A Milesburg man who was sentenced in July to serve up to four years in prison on animal cruelty charges and who appealed his conviction again has been found guilty for allowing a herd of beef cattle to starve over the winter on his farm.
Prosecutors said Thomas Shawley, 56, was back in Centre County Court on Monday for a non-jury trial before Judge Jonathan D. Grine. And Shawley was again convicted on 28 summary violations for animal cruelty and failing to properly dispose of dead domestic animals.
Shawley was first convicted on the charges in July at a summary trial before District Judge Allen Sinclair.
He failed to show for that trial, and in his absence was found guilty and sentenced to serve one year and seven months to four years and nine months in prison.
Shawley appealed the conviction and sentence to Common Pleas Court and was granted the new trial before Grine.
District Attorney Stacy Parks Miller, who was present for both summary trials and participated in the investigation, said she will ask Grine to hand down the same sentence. Sentencing is scheduled for Dec. 2.
Court documents do not list an attorney for Shawley.
“We expect the same result and will ask for the same sentence at the upcoming sentencing,” Parks Miller said in a statement. “Witnessing the condition these animals were in firsthand was shocking and heartbreaking and defines inhumane behavior.”
Prosecutors said the state Department of Agriculture and Society for the Prevention of Cruelty to Animals were called in February to investigate complaints of animal abuse.
A badly malnourished herd of cattle was found in an enclosed, muddy field on the Burnside Township farm with no available food.
Several cattle were dead in the field, covered with snow. Others were so emaciated that their bones could be seen through their winter coats, prosecutors said.

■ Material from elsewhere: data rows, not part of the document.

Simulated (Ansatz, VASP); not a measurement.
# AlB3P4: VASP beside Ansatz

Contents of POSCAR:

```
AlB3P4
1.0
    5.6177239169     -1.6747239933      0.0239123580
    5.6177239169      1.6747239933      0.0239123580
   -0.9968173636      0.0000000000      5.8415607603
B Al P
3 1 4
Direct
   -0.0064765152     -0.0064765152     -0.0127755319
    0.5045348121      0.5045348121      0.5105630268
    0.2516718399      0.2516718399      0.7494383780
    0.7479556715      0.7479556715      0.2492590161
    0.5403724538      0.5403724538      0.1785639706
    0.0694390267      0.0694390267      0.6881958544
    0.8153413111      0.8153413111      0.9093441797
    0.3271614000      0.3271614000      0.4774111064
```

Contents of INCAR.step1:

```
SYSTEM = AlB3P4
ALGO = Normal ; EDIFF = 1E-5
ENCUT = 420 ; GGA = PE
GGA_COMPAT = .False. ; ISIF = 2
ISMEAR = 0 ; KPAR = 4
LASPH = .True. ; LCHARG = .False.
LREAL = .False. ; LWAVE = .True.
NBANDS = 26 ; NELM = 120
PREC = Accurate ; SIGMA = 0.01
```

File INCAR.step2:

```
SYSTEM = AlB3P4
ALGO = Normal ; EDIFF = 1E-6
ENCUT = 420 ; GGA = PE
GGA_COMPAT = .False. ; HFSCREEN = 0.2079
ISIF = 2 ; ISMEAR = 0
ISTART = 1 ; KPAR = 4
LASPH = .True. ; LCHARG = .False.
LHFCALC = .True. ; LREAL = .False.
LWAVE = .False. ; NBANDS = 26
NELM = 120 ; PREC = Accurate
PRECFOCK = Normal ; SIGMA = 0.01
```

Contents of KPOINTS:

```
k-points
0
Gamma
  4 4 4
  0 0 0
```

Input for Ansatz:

Some sets of calves and their mothers were among the dead. Bone marrow from the calves was later tested to determine levels of malnutrition.
Prosecutors said the tests revealed “startlingly low” bone marrow content, indicating the animals had burned through almost all their fat in place of food.
The surviving animals were taken from the property and some recovered.
Shawley allegedly told authorities he hadn’t provided adequate food and care for the animals, and that over time it “had gotten away from him, “ prosecutors said.